Dan Rigazzi Talks About The Magic Flute
Once upon a time, a prince woke to find himself lost in an enchanted forest in a strange land. He had no idea how he had arrived in such a place, nor how he would ever return home. The forest was dark and full of mysterious sounds. He was alone and afraid.
So begins The Magic Flute, one of Mozart’s last works, which premiered in Vienna in September of 1791, three months before Mozart’s untimely death. The Magic Flute is the last operatic masterpiece of the 18th century and is often considered a bridge between the age of reason and the romantic period. When we think of the 18th century, we can’t help but think of the enlightenment values that inspired our founding fathers.
It was an age of scientific thinking and new ideas about what it means to be human. But just as our own scientific age has spawned an entire fantasy genre we know as science fiction, the 18th century had its own fantastical stories filled with magical lands, wizards, sorceresses, magic lamps, genies trapped in bottles, and captive maidens. Mozart enjoyed attending popular plays and theatrical spectacles based on fairy tales as well as books like A Thousand and One Nights. In fact, there is a contemporary account of his wife, Constanze, reading him Aladdin’s Lamp and Cinderella the night before the Don Giovanni premiere.

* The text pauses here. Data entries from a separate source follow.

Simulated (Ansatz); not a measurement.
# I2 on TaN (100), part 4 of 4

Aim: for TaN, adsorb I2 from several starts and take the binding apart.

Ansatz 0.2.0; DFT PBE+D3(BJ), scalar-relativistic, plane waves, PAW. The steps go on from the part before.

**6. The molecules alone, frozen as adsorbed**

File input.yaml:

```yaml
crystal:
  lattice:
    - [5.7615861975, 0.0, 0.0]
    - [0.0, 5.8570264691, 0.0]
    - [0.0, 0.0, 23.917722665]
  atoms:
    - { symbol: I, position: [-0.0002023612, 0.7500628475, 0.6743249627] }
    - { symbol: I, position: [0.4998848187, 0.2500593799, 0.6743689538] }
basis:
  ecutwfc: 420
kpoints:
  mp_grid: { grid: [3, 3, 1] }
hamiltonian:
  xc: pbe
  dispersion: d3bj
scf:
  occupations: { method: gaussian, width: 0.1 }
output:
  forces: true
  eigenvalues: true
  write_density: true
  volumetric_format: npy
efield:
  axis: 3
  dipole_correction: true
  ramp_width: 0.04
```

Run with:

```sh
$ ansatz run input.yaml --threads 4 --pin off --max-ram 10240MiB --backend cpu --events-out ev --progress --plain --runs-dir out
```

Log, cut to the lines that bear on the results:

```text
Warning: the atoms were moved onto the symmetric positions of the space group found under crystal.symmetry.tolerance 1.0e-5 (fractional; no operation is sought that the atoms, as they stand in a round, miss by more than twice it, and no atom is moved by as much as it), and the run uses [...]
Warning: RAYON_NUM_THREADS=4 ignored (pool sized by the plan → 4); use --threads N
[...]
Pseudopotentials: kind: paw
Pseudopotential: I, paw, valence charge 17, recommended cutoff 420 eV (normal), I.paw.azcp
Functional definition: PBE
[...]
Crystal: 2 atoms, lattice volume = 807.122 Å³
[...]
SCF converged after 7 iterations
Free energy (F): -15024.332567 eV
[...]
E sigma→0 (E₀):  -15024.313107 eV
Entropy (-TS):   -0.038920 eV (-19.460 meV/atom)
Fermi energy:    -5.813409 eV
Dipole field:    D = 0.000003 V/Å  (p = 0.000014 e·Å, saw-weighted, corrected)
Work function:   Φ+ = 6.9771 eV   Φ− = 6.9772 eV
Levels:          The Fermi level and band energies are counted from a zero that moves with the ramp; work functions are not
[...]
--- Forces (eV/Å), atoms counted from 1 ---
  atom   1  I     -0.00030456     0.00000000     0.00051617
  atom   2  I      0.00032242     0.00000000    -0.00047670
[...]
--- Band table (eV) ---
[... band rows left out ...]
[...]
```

The actor, impresario, playwright and librettist, Emmanuel Schikaneder, based the libretto for The Magic Flute on a popular fairy tale collection called Dschinnistan, by Wieland, Einsiedel and Liebeskind. All the main elements of The Magic Flute can be found in the stories in this collection: a group of wise old men instructing a headstrong youth, the trials of fire and water, the magic spirits who guide the hero, the sorceress queen with the captive daughter, and the wizard who at first appears to be evil and then turns out to be good. Even act two’s magic feast appears in this collection of stories.
There were a number of other sources for Schikaneder’s libretto, including a fantastical story called Sethos, as well as the initiation rituals of the Freemasons, of which he and Mozart were both members.
Over the last 200 years, much has been made of the Masonic allusions in the opera. There is even a reading of the piece, dating from the 19th century, that sees The Magic Flute as a complex allegory about the persecution of Freemasons in mid-eighteenth century Vienna. In a recent book called Magic Flutes & Enchanted Forests, David J. Buch debunks this notion and places the piece, where I think it belongs, in the theatrical tradition of “the marvelous.” The plays of Calderón de la Barca, the operas of Gluck, numerous popular spectacles and contemporary fairy tale collections all reach their culmination in Mozart and Schikaneder’s masterpiece.
This production of The Magic Flute was inspired by the painter René Magritte, a 20th century master of “the marvelous.” His work is filled with portals—doorways, picture frames, windows, even the human eye—which lead the viewer from everyday reality into the fantastical world of our dreams. And what is a fairy tale, if not a dream refashioned into an iconic account of the human experience? We are dazzled by their surprising and magical plot turns, while at the same time we recognize our own struggles in the tribulations of fairy tale heroes and heroines fighting for their place in the world. Who among us is not the hero of our own life; slaying dragons, passing through arduous trials, all to find our true love and remake the world in our own image? This is the enduring power of the fairy tale and of The Magic Flute, one of the most beloved works in the operatic repertoire.